Reference at Newman Library

Reference USA Historical Data Renamed as Infogroup Historical Business

The listing for Reference USA Historical Data on the databases pages will now be displayed as Infogroup Historical Business. What’s also news here is that the data is now available on the WRDS platform. Ryan Phillips provided this updated description:

(Baruch users only) Provides calendar year-end snapshots of local business data from 1997 to 2024. It contains business identification, location, industry, corporation hierarchy, employment, sales, and most other attributes available in Reference Solutions (including XY coordinates that allow the data to be plotted and mapped using GIS software).

Please note that this name change doesn’t affect our listing for Reference Solutions, which provides current information. Here is the description for that database, which was previously known as Reference USA and continues to focus on offering current information only:

Detailed information on more than 14 million U.S. businesses, 210 million U.S. residents, 855,000 U.S. health care providers, 1.5 million Canadian businesses, and 12 million Canadian households.

A-Z List for Journals in OneSearch

With the latest Primo release, the interface in OneSearch now features an A-Z way to browse journals by title (it’s just below the search box on the Journals page). Given the vast number of periodicals we have online access to, the A-Z route isn’t an efficient way to look up a title. For my test today, I went looking for the literary journal Callaloo and found that it was title number 850 in the C’s; that was a LOT of paging through results to verify that we do indeed have access to Callaloo (and that was after I changed the default display from 10 items per page to the max of 50).

New Interface in June for All EBSCO Databases

The new interface for EBSCO databases that was first launched last year will be live for Baruch in June (exact date isn’t determined yet but it will probably be late in the month). With this new UI, anyone who has done a instructional video demonstrating an EBSCO database, embedded screenshots in a research guide, or built a custom search box to an EBSCO database will need to revise what they have.

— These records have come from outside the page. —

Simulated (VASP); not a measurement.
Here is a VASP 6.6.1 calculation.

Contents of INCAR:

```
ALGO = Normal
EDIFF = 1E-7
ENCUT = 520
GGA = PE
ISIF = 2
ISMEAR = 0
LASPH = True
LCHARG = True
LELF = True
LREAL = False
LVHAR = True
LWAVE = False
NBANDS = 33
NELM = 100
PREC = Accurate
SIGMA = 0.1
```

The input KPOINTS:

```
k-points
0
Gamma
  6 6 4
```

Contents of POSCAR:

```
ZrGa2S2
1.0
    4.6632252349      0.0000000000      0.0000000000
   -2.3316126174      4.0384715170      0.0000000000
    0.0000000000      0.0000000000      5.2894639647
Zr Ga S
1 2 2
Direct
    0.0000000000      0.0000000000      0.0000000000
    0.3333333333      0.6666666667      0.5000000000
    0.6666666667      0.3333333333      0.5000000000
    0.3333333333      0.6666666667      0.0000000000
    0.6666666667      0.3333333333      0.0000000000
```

If you’d like to take a peek at what the new interface looks like, we have ready and easy access to it here:

https://remote.baruch.cuny.edu/login?url=https://research.ebsco.com/c/kusd2j?db=a9h

Once we officially switch over, the existing database links on the library website and any permalinks we’ve shared should redirect. As is our usual procedure when there is a new set of URLs for an existing database collection, though, we will still update the database links on our website so we don’t have to count on EBSCO’s redirect to work.